Jane Austen’s earliest writings appear to have little in common with the restrained and realistic society portrayed in her adult novels. By contrast, they are exuberantly expressionistic tales of sexual misdemeanor, of female drunkenness and violence. They are characterized by exaggerated sentiment and absurd adventures. Running through them is a pronounced thread of comment on and wilful misreading of the literature of her day, showing how thoroughly and how early the activity of critical reading informed her character as a writer. Jane Austen did not simply outgrow her juvenile notebooks. There is ample evidence that the same critical intelligence that created these satirical depictions of the conventions and stereotypes of late 18th-century fiction, conduct books, and stage farce, continued to work within the more realistic framework of her mature novels. First drafts of books eventually published as Sense and SensibilityPride and Prejudice, and Northanger Abbey were written soon after the last of the juvenilia. It is not too fanciful to find traces of the strong-minded heroines of these early experiments in Elizabeth Bennet’s unladylike energy (“crossing field after field at a quick pace, jumping over stiles and springing over puddles” Pride and Prejudice ch. 7) and Emma Woodhouse’s dangerously undisciplined imagination.

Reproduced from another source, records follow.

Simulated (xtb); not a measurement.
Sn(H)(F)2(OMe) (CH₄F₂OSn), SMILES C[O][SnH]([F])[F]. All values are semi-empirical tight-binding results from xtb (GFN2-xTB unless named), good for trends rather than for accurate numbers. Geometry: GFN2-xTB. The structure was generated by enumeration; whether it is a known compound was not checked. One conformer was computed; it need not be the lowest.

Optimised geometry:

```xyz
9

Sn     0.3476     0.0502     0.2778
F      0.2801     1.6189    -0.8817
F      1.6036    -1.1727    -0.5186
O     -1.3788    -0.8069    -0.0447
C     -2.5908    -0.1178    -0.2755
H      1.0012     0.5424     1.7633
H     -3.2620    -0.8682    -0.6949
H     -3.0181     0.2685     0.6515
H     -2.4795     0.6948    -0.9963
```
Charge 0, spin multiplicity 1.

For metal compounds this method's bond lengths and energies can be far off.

View facsimiles of Austen’s Juvenilia notebooks, including the History of England, on the Jane Austen’s Fiction Manuscripts Digital Edition website.

Tom Lefroy

Thomas Langlois Lefroy (1776-1869 ) was an Irish Politician and judge, who eventually rose to the position of Chief Justice of Ireland. He was one of 10 children born to Colonel Anthony Lefroy of Limerick and Anne Gardiner. As the eldest son, the family depended on him to “rise into distinction and there haul up the rest.” This rise in distinction, from being the son of a soldier, to the chief Justice of Ireland was facilitated by Tom’s uncle, Benjamin Lefroy. Uncle Benjamin, in reality, great-uncle to young Thomas and his brothers and sisters, had made his money in the banking industry in Italy, before returning to London to take on life as a politician. He was greatly concerned with the welfare of his family and provided generously for his relative’s education, praising his “good heart, a good mind, good sense, and as little to correct in him as ever I saw in one of his age.” Tom graduated with top honors from Trinity College in Dublin in 1795 and soon began studying law in London. At some point, however, it was decided that he should take a break. Family history maintains that long nights poring over books had weakened his constitution and his eyesight. It was clear that he needed a rest. With a new term beginning in January 1796, Tom took several weeks off in December of 1795 to visit his Uncle and Aunt, Rev. George and Anne Lefroy in Ashe, nearly 60 miles away.

Anne Lefroy

It was there that this young law student made his mark on history, for nearby to Ashe, at Steventon, lived the Austen family. Their younger daughter, Jane, was a great favorite of Tom’s Aunt Anne, though close to 30 years separated them in age. Anne Brydges Lefroy was, by all accounts a handsome woman who held great powers of persuasion over her children and friends, and in return was respected and loved by many. She was in many ways Lady Russell to young Jane Austen’s Anne Elliot. Although it is clear that many letters are missing, the account of this meeting that we do have is due to the fact that Jane Austen’s dearest friend and older sister, Cassandra, was at the time of Tom’s visit, visiting her own fiancé, Thomas Fowle. She was absent for the whole of Lefroy’s visit to Ashe and in fact never met this man who might have been her brother-in-law. Only two letters survive from this period of Jane Austen’s life, but they are invaluable to the scholar seeking information about this only known love interest who obviously shaped Jane’s outlook on love and life. Many have argued that the tone of these letters does not sound like a woman deeply in love. It is important to consider, however, that Jane, but 20 years old at the time, no doubt expected them to be read to or at least shared with the Fowle family, with whom Cassandra was staying. She perhaps wished to express less than she felt in order to avoid embarrassment with her friends. It is also known that after Jane’s death, Cassandra ruthlessly purged her letters, lest any that might seem too personal fall into the wrong hands. We will never know what the missing letters were that Jane wrote to her sister.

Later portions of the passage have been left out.